I breathe for me to live.
I live to create balances in life for myself and other people.
And other people live to create balances for themselves and me.
At the end of the day no one owns your life.
You choose. You decide.
You take ownership of your own life
I am finally deciding to take mine.
Not all at one go.
I can't do that right now.
I'm still too broken and messed up
Almost 4 mths and the progession to a better tomorrow seems too slow.
Someone told me,"Slowly but surely"
Yes.. slowly but surely
Many said I have too much compassion that it kills my own life.
And i didnt want to listen to them.
Back then, I had a theory of my own life.
But now it shows.
It shows that no one took mercy on me.
At the end of the day they think for themselves.
Individuality.
The pushing didnt stop.
Neither did the stepping on the head.
Silence shouldn't be taken for weakness.
So many of them do not know WHO i am
I did mention I would carry my role according to the theatre i am in..
So why underestimate me?
For now I shall be standing on my ground.
Do what i think is best for myself and my family
Thing is i cant let go of my past.
I can't let go what had been done to me because I am still clinging on to the hurt and what I am still suffering.
My fault for letting it happen?
Maybe...
Huge possiblity.
But then again this has to stop.
They have to stop pushing me or stepping me on the head.
The reason why they push me to the brink because they didnt care the effects it had on me.
It wouldn't affect them anyhow.
They keep stepping on the head cos this head isn't theirs.
There is only so much I can take.
I remember the last time I was this angry.
When I was totally cheated by a guy.
Who promised me the moon, sun, stars, universe.
Name it.
But this time around, its worse.
Cos he touched the baseline of my life.
MY baseline.
And never in my life will i be able to see his face again.
Probably i am hoping for one more time.
Just one more.
And i hope i have enough composure to face him.
Enough anger and strength to throw it back at him.

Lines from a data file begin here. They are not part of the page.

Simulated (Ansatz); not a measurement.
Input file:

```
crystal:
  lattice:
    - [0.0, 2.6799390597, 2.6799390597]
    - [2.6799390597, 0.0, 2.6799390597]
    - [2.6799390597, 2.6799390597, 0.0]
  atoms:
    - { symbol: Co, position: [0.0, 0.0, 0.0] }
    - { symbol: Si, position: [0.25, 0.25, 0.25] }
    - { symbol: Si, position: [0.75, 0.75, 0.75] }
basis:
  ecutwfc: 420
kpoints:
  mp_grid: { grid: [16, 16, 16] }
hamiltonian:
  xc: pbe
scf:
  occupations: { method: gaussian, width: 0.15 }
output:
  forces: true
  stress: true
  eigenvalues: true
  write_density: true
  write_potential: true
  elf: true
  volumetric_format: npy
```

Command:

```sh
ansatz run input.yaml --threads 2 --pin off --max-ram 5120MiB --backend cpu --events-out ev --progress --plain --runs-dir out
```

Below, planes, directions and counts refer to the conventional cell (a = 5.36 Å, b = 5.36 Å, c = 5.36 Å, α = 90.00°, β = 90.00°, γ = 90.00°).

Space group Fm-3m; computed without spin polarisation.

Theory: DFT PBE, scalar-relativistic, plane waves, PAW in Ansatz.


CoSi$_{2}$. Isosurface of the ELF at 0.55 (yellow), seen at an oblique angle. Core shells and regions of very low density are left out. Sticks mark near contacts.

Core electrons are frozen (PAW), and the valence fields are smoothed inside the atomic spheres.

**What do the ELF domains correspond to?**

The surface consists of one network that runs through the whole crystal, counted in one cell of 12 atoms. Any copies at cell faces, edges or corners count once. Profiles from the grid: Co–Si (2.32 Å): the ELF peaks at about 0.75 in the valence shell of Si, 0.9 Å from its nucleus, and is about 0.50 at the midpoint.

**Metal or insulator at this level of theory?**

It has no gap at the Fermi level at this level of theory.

Since all these while I have been taking, i think it is time to throw back.
I am throwing it all back
To the rightful owner.
I can't have too much negativity in my life.
No more
(as I blogged this out, my heart was racing like F1)
Still, I had many good laughs today.
Lunch was great.
4 ladies and the man of the crowd.
All seated at the table eating away.
Topic: Bed Bugs
*lol*
And these were the ladies in the bus on the way back with a heavy stomach!
Darling Ef came later in the afternoon, sitting down at her desk for i-don't-know-how-many-hours trying to recall her Lotus Notes pwd!
*smack forehead*
It is never quiet when I am with my colleagues.
Somehow they make work environment a lil' lighter.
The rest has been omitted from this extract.